The Raptors’ chaos-engine of a defense ranks among the NBA’s most difficult to dissect. That’s partly because they can sic wave upon wave of go-go-Gadget-armed grinders on you every possession. It’s also partly because of how comfortable Nurse is deploying all that length in all manner of coverage schemes: switch, drop, blitz and trap, hedge and recover, full-court pressure, matchup zones, you name it. But as effective as all that variety can be — 10th in points allowed per possession last season and tops in turnover creation, kickstarting a devastating transition attack — Toronto will need answers when the game slows down and tightens up, because when you’re 26th in shot frequency at the rim and 24th in free-throw rate, you’re not going to beat the kind of elite defenses you’re going to see come the postseason.

That search will require continued experimentation and greater creativity from Nurse. It could also require more patience; the coach has a tendency to just ride the players he trusts until their wheels fall off. He can’t expect to lean on Siakam and VanVleet for 38 minutes a night to keep the offense afloat, and then be surprised when they pick up injuries or run out of gas come April.

The Raptors have to find a way to get easier buckets, whether it comes in the form of Barnes and Achiuwa taking leaps, the Siakam-VanVleet-Anunoby trio staying healthier, another source of offense suddenly emerging (New movie star Juancho Hernangomez? Second-year point big Dalano Banton? Magisterial high-post playmaker Thaddeus Young? A trade target Toronto might nab with the full complement of first-round picks still at its disposal?) … or, ideally, some combination of all of the above. The good news: When you’ve already got a core as versatile as Siakam, VanVleet, Barnes and Anunoby, you don’t necessarily have to hunt for specific kinds of help; you can seize the most attractive opportunity available to you, and trust that one of the league’s smartest, most malleable collections of talent will reform itself to make space for and maximize the new arrival.

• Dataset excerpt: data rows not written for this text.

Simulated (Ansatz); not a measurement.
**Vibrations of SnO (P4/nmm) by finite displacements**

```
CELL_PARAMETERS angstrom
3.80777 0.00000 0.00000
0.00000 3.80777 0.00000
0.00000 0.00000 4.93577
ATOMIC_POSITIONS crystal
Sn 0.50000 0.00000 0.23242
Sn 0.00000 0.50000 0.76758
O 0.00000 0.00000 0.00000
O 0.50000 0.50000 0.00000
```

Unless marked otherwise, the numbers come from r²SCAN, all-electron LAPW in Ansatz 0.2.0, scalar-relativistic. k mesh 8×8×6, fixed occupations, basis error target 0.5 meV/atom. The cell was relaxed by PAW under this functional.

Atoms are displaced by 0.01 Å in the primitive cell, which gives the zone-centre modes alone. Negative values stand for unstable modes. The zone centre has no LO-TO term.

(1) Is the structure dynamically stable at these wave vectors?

Whether that approach to roster-building, rotation management, game-planning, and problem-solving constitutes an upheaval of established norms or just plain evolution, I’m not really sure. What I do know, though, is that a Raptors team that rolls into town with its top guns healthy and fully operational is an opponent that nobody in the East really wants to deal with come springtime. I, on the other hand, would very much like to see it. The revolution may not be televised, but I’m down to watch whatever it is that these Raptors put on film.